The BEAMAnt is a phototactic bot which has potentially complex behavior depending on the light level. It has two photodiodes for light sensing, and two antennae which switch the motors into reverse when they touch something.
The core of the BEAMAnt is a 74AC240 chip wired as two coupled bicores. The first “photo” bicore oscillates at a frequency and symmetry determined by the light falling on the photodiodes—slow in low light, and faster in bright light. The second “motor” bicore generates a basic left/right oscillation that is used to alternate the motors. The two bicores are coupled by resistors, which can lead to complex interactions between them. The circuit has two tactile sensors, which temporarily reverse the polarity of the motor on the other side. This allows the bot to turn away from obstacles.

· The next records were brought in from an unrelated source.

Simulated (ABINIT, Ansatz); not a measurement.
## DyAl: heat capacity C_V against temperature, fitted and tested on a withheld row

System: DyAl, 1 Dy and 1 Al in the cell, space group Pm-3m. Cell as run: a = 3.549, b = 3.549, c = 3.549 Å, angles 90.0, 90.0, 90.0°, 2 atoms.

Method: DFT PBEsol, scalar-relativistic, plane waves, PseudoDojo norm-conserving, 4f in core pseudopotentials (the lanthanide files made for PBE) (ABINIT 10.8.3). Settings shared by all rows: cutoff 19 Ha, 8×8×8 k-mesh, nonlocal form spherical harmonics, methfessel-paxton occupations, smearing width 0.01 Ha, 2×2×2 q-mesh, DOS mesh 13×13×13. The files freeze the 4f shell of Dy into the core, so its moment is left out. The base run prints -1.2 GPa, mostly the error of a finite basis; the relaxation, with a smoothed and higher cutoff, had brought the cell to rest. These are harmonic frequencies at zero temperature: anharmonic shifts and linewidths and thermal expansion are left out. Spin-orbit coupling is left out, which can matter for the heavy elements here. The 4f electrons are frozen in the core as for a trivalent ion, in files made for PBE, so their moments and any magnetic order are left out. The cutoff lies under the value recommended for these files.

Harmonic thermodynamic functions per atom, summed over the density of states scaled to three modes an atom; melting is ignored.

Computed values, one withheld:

This BEAMAnt is based on two small gear motors (Solarbotics GM15) on a bent paperclip frame. I solarized the circuit with a Miller solar engine, which you can see hanging off the back in the “under the hood” shot below. Most of the circuit is free-formed around the ‘240 IC; the two photodiodes sit underneath the front corners of the solar cell, and the 0.047F capacitor acts as a nose.
Initially, the bot just scooted forward on a skid made from the bent paperclip. However, on anything other than a very smooth surface, the bot wasn’t able to turn around. I solved this by hot-glueing a small bearing from a floppy drive stepper motor over the skid.
This bot has impressive phototactic abilities. If the light source is off to the side, it will turn on its axis until it’s facing the light, and then head straight towards it. Obstacle avoidance could use a bit of tuning; the sensor timers capacitors don’t work very well in a solar-driven bot, because the power keeps dropping away.